According to a report on Germany’s progress in achieving domestic and international environment commitments, published by the Organisation for Economic Cooperation and Development (OECD) at the end of May, the share of renewables in electricity generation in Germany has nearly tripled since 1995, when it stood at 5.9%, to 16.8% in 2010.

Most of this growth has been since 2000, when the share was 7.2%. The Federal government has made it a priority to increase the share of renewables in the energy mix. Its 2010 Energy Concept envisages that renewable energy will account for at least 35% of gross electricity consumption in 2020, 50% in 2030, 65% in 2040 and 80% in 2050. These targets are more ambitious than the EU targets as a whole.

As well as introducing feed-in tariffs (FITs) for renewable energies, Germany has introduced a number of other incentives, including capital grants and low-interest loans, reduced tax rates for renewable-generated energy and heat, tax exemptions and quotas for biofuels and financial incentives for the use of renewables in buildings.

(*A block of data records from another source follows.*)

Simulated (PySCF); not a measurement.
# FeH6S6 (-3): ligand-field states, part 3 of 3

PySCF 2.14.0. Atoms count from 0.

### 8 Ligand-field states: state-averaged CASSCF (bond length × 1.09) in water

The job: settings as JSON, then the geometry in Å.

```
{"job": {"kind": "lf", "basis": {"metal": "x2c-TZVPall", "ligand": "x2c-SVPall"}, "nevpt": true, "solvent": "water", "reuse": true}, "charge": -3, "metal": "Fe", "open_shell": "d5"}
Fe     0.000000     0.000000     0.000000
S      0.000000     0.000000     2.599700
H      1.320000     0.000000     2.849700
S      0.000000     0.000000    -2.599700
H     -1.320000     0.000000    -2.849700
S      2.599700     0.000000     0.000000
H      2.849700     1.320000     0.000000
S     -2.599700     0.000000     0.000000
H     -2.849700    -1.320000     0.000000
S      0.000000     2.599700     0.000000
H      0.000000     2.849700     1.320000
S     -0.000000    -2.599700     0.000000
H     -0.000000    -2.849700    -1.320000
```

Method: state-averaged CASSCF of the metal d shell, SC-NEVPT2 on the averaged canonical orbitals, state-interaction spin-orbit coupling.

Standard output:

However, unlike FITs in other EU countries with similar schemes, the additional cost is passed onto end-use consumers as a surcharge on the electricity price. And these costs have increased sevenfold, from EUR 1.4 billion in 2000 to EUR 9.8 billion in 2010. This represents about 10% of the electricity price per kWh paid by the residential customer. According to the OECD report, an inherent risk in this policy is that, while the high prices can encourage energy savings, they could also push consumers to look to less expensive, carbon-intensive fuels. “Since renewables remain the core of German energy policy,” concludes the report, “controlling the cost of renewables support will remain a key challenge.”